High memory usage for file to file streaming - h5py and zarr
See original GitHub issueWhat happened:
Streaming dask arrays from disk back to disk appears to cause the entire array to be loaded into RAM. Same behaviour for both hdf5 files with h5py and zarr.
The test below creates a large random array, writes it to disk, then uses dask to reload the array and save in another file. I observed the same problems when saving into the same hd5 file (test2a
).
The correct behaviour appears to be present for dask 2.28, where RAM usage is far lower, capped at a moderate number of chunks.

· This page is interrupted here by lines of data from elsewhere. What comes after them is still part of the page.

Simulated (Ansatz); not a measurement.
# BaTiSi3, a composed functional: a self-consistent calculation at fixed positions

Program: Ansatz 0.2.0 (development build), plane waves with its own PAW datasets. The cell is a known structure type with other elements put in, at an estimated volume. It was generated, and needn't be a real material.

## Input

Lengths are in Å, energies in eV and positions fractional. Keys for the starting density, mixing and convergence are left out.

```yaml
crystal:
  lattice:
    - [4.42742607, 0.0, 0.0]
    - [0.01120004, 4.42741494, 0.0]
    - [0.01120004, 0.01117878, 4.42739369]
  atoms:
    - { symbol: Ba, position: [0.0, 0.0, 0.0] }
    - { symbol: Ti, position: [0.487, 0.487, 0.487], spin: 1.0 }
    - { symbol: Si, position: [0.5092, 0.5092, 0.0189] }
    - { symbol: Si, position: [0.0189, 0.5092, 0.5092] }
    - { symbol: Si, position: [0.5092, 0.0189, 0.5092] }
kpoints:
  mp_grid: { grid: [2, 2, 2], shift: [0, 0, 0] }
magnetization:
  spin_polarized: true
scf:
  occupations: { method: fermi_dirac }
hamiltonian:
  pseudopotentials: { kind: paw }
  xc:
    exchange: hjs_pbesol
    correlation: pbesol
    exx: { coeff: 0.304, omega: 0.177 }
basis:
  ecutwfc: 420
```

What you expected to happen:
RAM usage ought to be constrained to a small number of chunks - the behaviour seen in dask 2.28.
Minimal Complete Verifiable Example:
Single threaded example
import h5py
import dask
import dask.array as da
import os.path
from concurrent.futures import ThreadPoolExecutor
pool = ThreadPoolExecutor(max_workers=1)
dc = dask.config.set(pool=pool, scheduler='threads')
def test2():
# reading from one hdf5 file into another
fname = '/tmp/random_test2.hdf5'
fname2 = '/tmp/random_test2a.hdf5'
x = da.random.random((128, 512*10, 512*10), chunks=(128, 128, 128))
# write to hdf
x.to_hdf5(fname, '/data', chunks=True)
print("Finished stage 1")
h5 = h5py.File(fname, 'r+')
daskimg = da.from_array(h5['/data'])
# Now copy to another hdf5 file
print(daskimg)
daskimg.to_hdf5(fname2, '/data', chunks=True)
print("Finished stage 2")
def test2a():
# reading from one hdf5 file into another
fname = '/tmp/random_test2.hdf5'
fname2 = '/tmp/random_test2a.hdf5'
x = da.random.random((128, 512*10, 512*10), chunks=(128, 128, 128))
# write to hdf
x.to_hdf5(fname, '/data', chunks=True)
print("Finished stage 1")
h5 = h5py.File(fname, 'r')
daskimg = da.from_array(h5['/data'])
# Now copy to another hdf5 file
print(daskimg)
daskimg.to_hdf5(fname2, '/data', chunks=True)
print("Finished stage 2")
def test2b():
# reading from one zarr file into another
fname = '/tmp/random_test2b.zarr'
fname2 = '/tmp/random_test2b2.zarr'
x = da.random.random((128, 512*10, 512*10), chunks=(128, 128, 128))
# write to hdf
x.to_zarr(fname, component='data')
print("Finished stage 1")
daskimg = da.from_zarr(fname, component='/data')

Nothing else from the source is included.